My experience with this story is memorable as part of my introduction to what is sometimes referred to as estoric reading of the Bible.
I was led into this mode by a very small book by Maurice Nicoll entitled The New Man.
Some words have special metaphoric connotations and are found over and over in the Bible: three such words are stone, water and fire. (In this story wine serves as an alternative term for fire or spirit.)
Look in your concordance for any of these three words. Checking them out will give you pause for wonderment.
Look for example at Elijah’s contest with the 400 prophets of Baal. 1st Kings 18:17 ff: to end a terrible drought Elijah confounds the prophets of Baal. In the story you find a stone altar, water (first no water, then floods of water) and fire.)
Transform the fire to wine and the Wedding of Cana proves to be a similar story. We have stone waterpots, water put into them, and turned to wine.
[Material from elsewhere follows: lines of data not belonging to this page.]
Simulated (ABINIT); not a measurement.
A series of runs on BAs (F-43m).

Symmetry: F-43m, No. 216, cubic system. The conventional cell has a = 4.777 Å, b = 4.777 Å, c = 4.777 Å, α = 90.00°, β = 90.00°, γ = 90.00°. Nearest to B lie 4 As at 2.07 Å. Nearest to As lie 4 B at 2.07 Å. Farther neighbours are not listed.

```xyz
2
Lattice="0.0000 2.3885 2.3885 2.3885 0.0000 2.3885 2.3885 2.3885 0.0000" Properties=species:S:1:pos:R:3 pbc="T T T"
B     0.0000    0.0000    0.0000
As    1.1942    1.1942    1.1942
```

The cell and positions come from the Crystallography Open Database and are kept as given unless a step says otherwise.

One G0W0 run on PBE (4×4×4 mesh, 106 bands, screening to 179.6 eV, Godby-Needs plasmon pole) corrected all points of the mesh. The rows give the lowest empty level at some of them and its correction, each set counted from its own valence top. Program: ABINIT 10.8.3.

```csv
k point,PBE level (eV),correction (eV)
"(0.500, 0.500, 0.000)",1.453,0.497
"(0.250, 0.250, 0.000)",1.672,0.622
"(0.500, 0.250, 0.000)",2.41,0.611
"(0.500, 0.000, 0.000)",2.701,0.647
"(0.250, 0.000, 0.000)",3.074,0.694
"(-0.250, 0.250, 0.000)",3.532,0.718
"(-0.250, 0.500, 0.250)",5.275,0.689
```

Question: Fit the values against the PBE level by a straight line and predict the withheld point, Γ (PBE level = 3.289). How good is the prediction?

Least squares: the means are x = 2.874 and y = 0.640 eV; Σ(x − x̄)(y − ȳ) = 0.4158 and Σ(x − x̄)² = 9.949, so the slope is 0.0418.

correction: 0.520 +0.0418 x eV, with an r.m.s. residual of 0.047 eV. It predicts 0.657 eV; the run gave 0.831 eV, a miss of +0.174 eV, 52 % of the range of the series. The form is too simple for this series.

Both stories have a similar (esoteric) meaning:
Stone represents the lowest level of spiritual consciousness,
Water represents an awakening to the Way. (We’ll hear more about this miraculous water in John: in chapter Three we’ll hear about being born of water, and still later more about life giving water.
Wine points toward the fire that broke out on the Day of Pentecost.
So we have description of three spiritual levels: the stony “unborn”, born of water, and born of the Holy Spirit and fire (also called the New Wine). As David said, John referred to this as a sign. To me it seems like a sign of the spiritual movement in God’s people about to take place.
An understanding of this kind of symbology did a lot to renew my interest in the Bible and in the life of the spirit.